People of faith: AFSC and its legacy of peace

Studying English in college, one of the things I loved most about literature of all kinds was how it connected me so deeply to the humanity of people living in other centuries and other countries. Now I love reading old publications down in the American Friends Service Committee's (AFSC) archives for the same reasons—to marvel at how language has changed while our core beliefs have remained the same.

In December 1967, AFSC placed an advertisement in The New York Times with the headline, “What days are holy?” It read, “At this time of the holy days of four world faiths—Christianity, Judaism, Buddhism and Islam—when men’s thoughts turn to peace, the American Friends Service Committee calls once again for the United States to take the lead in ending the war in Vietnam.” 

AFSC has been in the business of advertising peace for almost 100 years now, and has been doggedly committed to using nonviolence and grassroots organizing as viable and achievable means of creating a more peaceful world. As the U.S. has sustained almost constant war during the 20th and now 21st century, the message has been the same—militarism is no way to ensure more security or more freedom.

This vision is grounded in religious convictions, though the religious foundation was sometimes more clearly articulated during AFSC’s earliest days, particularly in the publications I find in the archives. Throughout each one, it is clear that AFSC is based profoundly on a deep faith, unshaken by the actions of the American empire.

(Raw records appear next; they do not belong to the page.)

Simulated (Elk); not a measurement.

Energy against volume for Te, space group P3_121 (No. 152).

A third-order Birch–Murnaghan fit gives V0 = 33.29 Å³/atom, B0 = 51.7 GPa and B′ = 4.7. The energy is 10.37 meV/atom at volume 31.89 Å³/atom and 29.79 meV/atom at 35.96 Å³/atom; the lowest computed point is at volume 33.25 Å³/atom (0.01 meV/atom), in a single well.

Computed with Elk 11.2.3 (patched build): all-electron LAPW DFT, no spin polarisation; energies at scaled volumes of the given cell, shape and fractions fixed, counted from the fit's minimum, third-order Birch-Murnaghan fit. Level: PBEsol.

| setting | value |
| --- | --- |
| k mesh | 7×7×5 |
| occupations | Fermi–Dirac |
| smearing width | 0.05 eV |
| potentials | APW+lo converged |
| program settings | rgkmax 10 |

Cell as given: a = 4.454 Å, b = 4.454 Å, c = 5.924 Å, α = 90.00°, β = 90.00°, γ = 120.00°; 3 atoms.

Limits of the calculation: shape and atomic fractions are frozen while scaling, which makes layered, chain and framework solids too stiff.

Wouldn’t it be easier if AFSC just let go of this whole “faith” concept altogether? It is a concept most easily dismissed or ignored, and makes many people these days, myself included, very uncomfortable. So often it is used as an excuse for inaction in the face of injustice, or, worse, an excuse for outright oppression.

What this faith perspective lends, I learned when reading this article, is a larger commitment to live into our ideals. “America must turn about,” the advertisement goes on to say. “Whatever others do, our country must stop hating and killing. … It does no good for America to profess faith in moral conduct unless American policy exhibits it.”

In this context, I read that faith means taking actions based on a deep belief in the potential for humans to do good, and is only valid if that belief is followed through fully and authentically. Faith seems to imply consistency in actions that are sustained through a deep trust of the righteousness of humanity. To live without faith is to live in fear—and to live in fear is to ensure annihilation. 

During the Cold War, when annihilation seemed right on the horizon, AFSC became actively involved in the movement for nuclear disarmament. In the age of a threatened nuclear holocaust, faith must have seemed a fragile instrument for ensuring security.  Sometimes, all we can do is trust and be humble.

Looking back to 1947, when AFSC published what might be called a religious “tract,” I found language about faith that I was, honestly, surprised to discover. In a pamphlet called “A Summons to Faith and Repentance,” AFSC calls for an American “turn about,” as phrased in that later article in The New York Times. The only way to avoid further war and catastrophe, it said, “requires of us that we individually and as a nation repent, that we literally turn about… not only from our use of mass violence but from what is worse—our readiness to use this violence whenever it suits our purpose, regardless of its cost to others.” To “turn about” requires faith, a deep faith in the ability of humans to trust one another and live in harmony together. 

In my lifetime it seems as though faith has gotten a bad rap, and is often understood as the blind acceptance of an abstract “good” that cannot be proven. Henry J. Cadbury, one of the founders of AFSC, responds to this criticism in his 1957 article “Religious Pacifism, A Realistic View,” by asserting that faith is in fact an action, a “decision to practice and exemplify the good instead of the evil.”

Perhaps the only real difference, then, between a religious approach to peace and a nonreligious one is a willingness to admit that we can only “prove” so much; the rest—the world we seek—must be built upon faith that it is possible, that it is good, and with the knowledge that we must work for it however we can.

Faith is essentially human. For we are all acting on faith, every day—faith that our decisions will be the right ones; faith that we will be loved, cared for; faith that when we express ourselves honestly, we will have positive responses in return.

According to Cadbury, faith is “obedience to what seems to us a categorical demand, and it is by faith and faith alone that in the storms and stresses, in the arguments and debates, we can be expected as individuals and to any degree as a Society of Friends to maintain this testimony—not blindly, not untested, not against evidence, but by faith in its validity on moral grounds.”

During our time, like any other, remaining faithful to peace is a willingness to honestly engage with the world. It is a willingness to find meaning through our inherent desire to live and live well. To be faithful is to claim the connection that tugs at our souls, generation after generation.